The ALCOOL Analyzer
ALCOOL is a static analyzer whose input language, namely the Parallel Automata Meta Language, is a fragment of the Dijkstra's PV language [6]. PAML comes with a parallel random-access abstract machine (PRAM) based on shared memory following the concurrent read exclusive write convention (CREW).
The ALCOOL input language
PAML is a concurrent toy language. A PAML program is made of several sequential processes running in parallel and sharing resources. There are three kinds of resources:
- A memory location or variable v is declared using
the following syntax, where <value> indicates the initial value of
the variable, it can be any decimal number.
var: v = <value>
The content of the variable v can be modified by an assignment where ε is any PAML expression.v := ε
PAML does not support pointer handling. In particular two distinct identifiers always refer to different memory location. In doing so one avoids aliases and we can decide, at compile time, is a race condition can occur. - A semaphore s is declared using the following syntax, where
arity is an integer indicating how many tokens of type
s are available in the pool of resources at the beginning of the
execution of the program.
sem: <arity> s
A process tries to take a token of type s by the instruction P(s) which should be read as "take a token of type s from the common pool of resources". If such a token is available in the pool of resources, then the process obtains it. Otherwise the process is stalled until a token of type s is available. A process can hold several tokens of the same type. A token of type s is released using the instruction V(s) which shoul dbe read as "put th token back to the pool". If the process which performs the instruction V(s) does not hold a token of type s, the instruction is ignored and the execution of the process keeps on going. - A synchronization barrier b is declared using the following syntax, where
arity is an integer indicating how many processes the barrier
b can stop.
sync: <arity> b
The instruction W(b), which should be read as "wait behind the barrier
b", indeed stops any process that meets it until a certain
number of processes get blocked by it. When the threshold, viz the arity
of the barrier b, is crossed, the executions of all the
processes stalled by the instruction resume. The "Wait" instruction can
be seen as a weakened form of parallel compound since the latter creates
the processes that it synchronizes while the former does not.

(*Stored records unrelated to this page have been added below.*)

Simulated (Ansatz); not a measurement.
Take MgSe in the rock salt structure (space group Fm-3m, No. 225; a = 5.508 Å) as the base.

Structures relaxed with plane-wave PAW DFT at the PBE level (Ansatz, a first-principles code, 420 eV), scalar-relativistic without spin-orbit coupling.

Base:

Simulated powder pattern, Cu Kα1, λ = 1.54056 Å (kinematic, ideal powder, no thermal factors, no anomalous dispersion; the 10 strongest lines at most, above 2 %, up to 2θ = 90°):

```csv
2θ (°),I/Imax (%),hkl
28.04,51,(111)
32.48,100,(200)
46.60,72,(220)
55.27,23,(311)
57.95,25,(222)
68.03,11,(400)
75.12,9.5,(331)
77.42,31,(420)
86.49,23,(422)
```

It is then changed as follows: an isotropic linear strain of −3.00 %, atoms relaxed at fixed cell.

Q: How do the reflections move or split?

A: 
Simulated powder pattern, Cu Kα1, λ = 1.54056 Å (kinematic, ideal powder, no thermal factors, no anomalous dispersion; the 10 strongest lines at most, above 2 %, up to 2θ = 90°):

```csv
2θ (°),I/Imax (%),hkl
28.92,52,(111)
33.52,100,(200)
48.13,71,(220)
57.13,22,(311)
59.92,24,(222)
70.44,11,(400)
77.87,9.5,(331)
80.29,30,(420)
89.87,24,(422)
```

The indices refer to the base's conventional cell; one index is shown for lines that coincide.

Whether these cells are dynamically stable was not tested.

A process p is declared using the following syntax, where body is a sequence of instructions.
proc: p = <body>The constructions offered by PAML to describe sequential processes are rather unusual. PAML is actually much closer to the intermediate language of a compiler like GCC or LLVM than to a human friendly one. In that spirit, processes should be understood as "basic blocks". The branchings follows the syntax thereinafter, where ε_{k} is a PAML expression for all k in {1,...,n} and <body_{k}> is a sequence of instructions for all k in {1,...,n+1}. The value 0 being interpreted as false, the branching instructions selects the first k such that ε_{k} evaluates to a nonzero value.
<body_{1}>+[ε_{1}]+...+<body_{n}>+[ε_{n}]+<body_{n+1}>Moreover, PAML does not explicitly offer looping instruction. Instead it has a "Call" instruction C(p) which leaves the execution of the current process and starts the execution of the process p. It should be compared with the Unix instructoin exec which replaces the current process by the one that is "called". In particular their is no return mechanism.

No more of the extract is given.